Comparing with a vegetation-type map of the Loess Plateau (Figure 1a) and a topographic map of Shanxi Province in China (Figure 1b), SGs on nine mountains were investigated from July to August in the summer of 2023, namely, Dianding (DD) in the Liuleng mountain system; Beitai (BT) and Dongtai (DT) in the Wutai mountain system; Malun (ML), Heyeping (HY), Yunzhong (YZ), and Yunding (YD) in the Lvliang mountain system; and Shunwangping (SU) and Shengwangping (SE) in the Zhongtiao mountain system (

Table 1. Geographical data and abbreviations for the nine mountains surveyed on the east of the Loess Plateau with three, four, and two mountains in its northern, central, and southern parts, respectively. According to the elevations, the type of grassland is only alpine grassland in BT with an elevation of more than 3000 m, and the others are subalpine grasslands with elevations of less than 3000 m.
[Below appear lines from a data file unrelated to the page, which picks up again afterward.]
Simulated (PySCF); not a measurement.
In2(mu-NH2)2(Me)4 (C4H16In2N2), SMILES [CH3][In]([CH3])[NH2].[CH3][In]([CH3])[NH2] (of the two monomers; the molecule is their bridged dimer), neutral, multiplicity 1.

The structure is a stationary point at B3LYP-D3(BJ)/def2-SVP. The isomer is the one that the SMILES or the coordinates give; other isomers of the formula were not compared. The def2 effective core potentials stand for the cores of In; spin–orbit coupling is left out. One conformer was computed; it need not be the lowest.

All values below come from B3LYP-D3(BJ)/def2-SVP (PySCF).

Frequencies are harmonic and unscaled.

Location	Mountain Name (Abbreviation)	Latitude (°N)	Longitude (°E)	Elevation (m)	Grassland Type
North	Dianding (DD)	39.85	113.94	2265	Subalpine grassland
	Beitai (BT)	39.08	113.57	3045	Alpine grassland
	Dongtai (DT)	39.05	113.67	2565	Subalpine grassland
Central	Malun (ML)	38.75	111.93	2710	Subalpine grassland
	Heyeping (HY)	38.71	111.84	2745	Subalpine grassland
	Yunzhong (YZ)	38.68	112.43	2260	Subalpine grassland
	Yunding (YD)	37.88	111.54	2690	Subalpine grassland
South	Shunwangping (SU)	35.42	111.96	2250	Subalpine grassland
	Shengwangping (SE)	35.34	112.21	1720	Subalpine grassland

). These mountains have typical SGs with a large area and facilitate relatively easy plant sampling. Among these mountains, DD, BT, and DT were geographically classified as northern; ML, HY, YZ, and YD as central; and SU and SE as southern mountains in Shanxi Province [24].

Additionally, prior to conducting this experiment, permission was obtained in a 2016 field survey from the Luyashan National Nature Reserve (Xinzhou City) for DD, BT, and DT; the Pangquangou National Nature Reserve (Lvliang City) for ML, HY, YZ, and YD; and the Wulushan National Nature Reserve (Linfen City) for SU and SE. These cities are all in Shanxi Province of China. This permission was obtained successfully, as the field studies did not involve endangered or protected plant species.

2.3. Measurement of Plant Biomass

Five plots were set up randomly at each of the nine mountain sites to measure plant diversity and biomass, with forty-five plots in total. Each plot had a size of 1 m² due to the sampling on herbaceous communities, and 5 m² in total was for each mountain site. The herbaceous species in the study site were categorized into three major plant functional groups: sedges, grasses, and forbs [21,22]. The life forms of various species were confirmed with reference to the Flora of China (http://www.iplant.cn/ (accessed on 23 September 2013)).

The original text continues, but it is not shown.